Sharing a safe home with a child in need

This family of six welcomes foster children into their home and think you should consider it too

Megan and Gavin Rosser reckon their family is happier whenever they share their home with a foster baby. It is obvious that love is in greater supply than tidiness in their cosy house in Lugarno in Sydney’s south, where stuff spills out of drawers and onto the floors amid the hurly-burly of family life.

“I always say we smile more when we’ve got a baby in the house because you’re always smiling at the baby to make them smile back, so that makes us happier,” says Megan, sitting on the couch with her husband Gavin, who is senior minister at Lugarno Anglican Church.

I remember that night just thinking and praying ‘how do you look after orphans?’ No one really comes to your door and says ‘here’s a child, can you take care of this one?’ If you’re going to look after an orphan you need to be a foster carer, really.

Megan, who is a full-time mother to Grace, 7, Hosanna, 10, Ben, 12, and Sam, 13, decided she wanted to foster a baby when Grace turned two. She realised she didn’t want to have another child but she wasn’t ready to go back to work and she liked having a baby in the house.

It took a few months for Gavin to get on board with the idea.

“My initial reaction was not very positive really,” confesses Gavin.

“I thought it sounded a bit strange, a bit weird, to take care of someone else’s kids.

“Some months later we were in a Bible study looking at the book of James and there’s a verse: ‘Religion that is pure and faultless is this: look after orphans and widows in their distress.’ I remember that night just thinking and praying ‘how do you look after orphans?’ No one really comes to your door and says ‘here’s a child, can you take care of this one?’ If you’re going to look after an orphan you need to be a foster carer, really. I feel like God put that on my heart.”

Over the past 3½ years the Rosser family have fostered six babies through Anglicare, all short-term placements until an order is made for permanent care. They talked to Eternity about their experiences to support Foster Care Week from 11-17 September.

At the moment they have a beautiful six-month-old boy and the love they shower on him is obvious when Megan brings him downstairs after his nap and the girls come home from school.

Because the family only take temporary placements, saying goodbye is challenging for all concerned. It’s hard for the baby because the attachment process is broken. And it’s hard on the family because the babies just start getting playful when they leave and the children have to start at the newborn stage again.

“We’re not feeling like we want to stop, but every time they leave I think, ‘maybe we should just keep this one.’ But we haven’t had that option yet anyway because they’ve all gone to relatives or with a sibling,” says Megan.

Although the Rosser children have always helped out, even the boys, at first they didn’t understand the fostering concept.

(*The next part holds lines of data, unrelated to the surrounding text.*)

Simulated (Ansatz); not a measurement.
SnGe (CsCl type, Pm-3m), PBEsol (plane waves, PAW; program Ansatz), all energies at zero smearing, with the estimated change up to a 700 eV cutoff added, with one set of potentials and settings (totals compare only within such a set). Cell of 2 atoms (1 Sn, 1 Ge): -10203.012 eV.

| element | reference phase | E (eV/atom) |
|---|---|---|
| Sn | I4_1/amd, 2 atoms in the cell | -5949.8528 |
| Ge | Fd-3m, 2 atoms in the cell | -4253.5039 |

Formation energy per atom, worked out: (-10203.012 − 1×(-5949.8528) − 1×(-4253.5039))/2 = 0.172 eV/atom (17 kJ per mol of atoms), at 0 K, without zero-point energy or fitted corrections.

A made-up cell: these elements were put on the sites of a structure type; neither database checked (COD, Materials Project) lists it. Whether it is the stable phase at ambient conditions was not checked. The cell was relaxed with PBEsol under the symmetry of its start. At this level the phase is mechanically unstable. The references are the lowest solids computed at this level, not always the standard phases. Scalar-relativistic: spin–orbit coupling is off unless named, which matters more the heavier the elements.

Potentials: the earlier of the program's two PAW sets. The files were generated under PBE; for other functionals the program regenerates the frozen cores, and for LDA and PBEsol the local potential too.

“They would ask ‘Where are his parents? Are they sick? Or did they die?’ They thought ‘why else would a mother or a father not have their own children?’ When they were younger we said ‘they are kind of sick, they are not able to look after them,’ and now as they get older the older ones understand that there are other issues.”

 “For our children it shows them faith in action because it’s something they can contribute to.”

The main issue with the baby they have now was his constant crying during his first few weeks from the pain of two hernias associated with his premature birth.

“After he had the second hernia repaired – new baby,” says Megan with relief.

“Within a week he was looking at us and smiling,” adds Gavin.

Hosanna bounces in after having afternoon tea and takes the smiling blonde-haired baby on her lap and tickles his tummy.

“I like babies because they’re cute and they’re fun and they make me happy,” she says.

“I was doing peekaboo with (the previous baby) and even now I’m doing peekaboo with him because I haven’t got out of the habit,” she adds, laughing at herself.

Gavin and Megan believe it is important for Christian couples to be foster carers as a way of living out God’s love for the fatherless and so give foster children a good foundation to believe in a loving Father God.

“Our motives for doing it are to share our love, share our faith, share our family.”

Gavin adds that while they receive lots of praise for their open-heartedness, it pales in comparison with what God has done for them through his son.

“Being Christian keeps us humble in the sense that you think God’s accepted us into his family, and so for us to do this for someone else is a small reflection of what he’s done for us, which is so much greater. When you put it in that context it doesn’t seem as though we are doing something so wonderful.”

“The other thing is for our children it shows them faith in action because it’s something they can contribute to,” adds Megan.

“They help look after the kids, they share their parents and they share their house, so they get to say ‘we’ve got a really good life, we’ve got a family that loves us, a safe home, so we can share that with other people.’”

Megan always takes photos and writes a little life story for her foster baby, creating a record of their life that they take with them to their next placement “so there are no blank spots.”

Both Gavin and Megan found the training from Anglicare very helpful and say they always have access to a caseworker whenever they need support. They also receive great support from their church family.

“We’ve got a home and we’re sharing with somebody that doesn’t have one, so we’re putting into practice what God says about caring for people,” says Megan.

Pray

Some prayer points to help

Please pray that more children will spend their formative years with parents who love them and teach them that God loves them.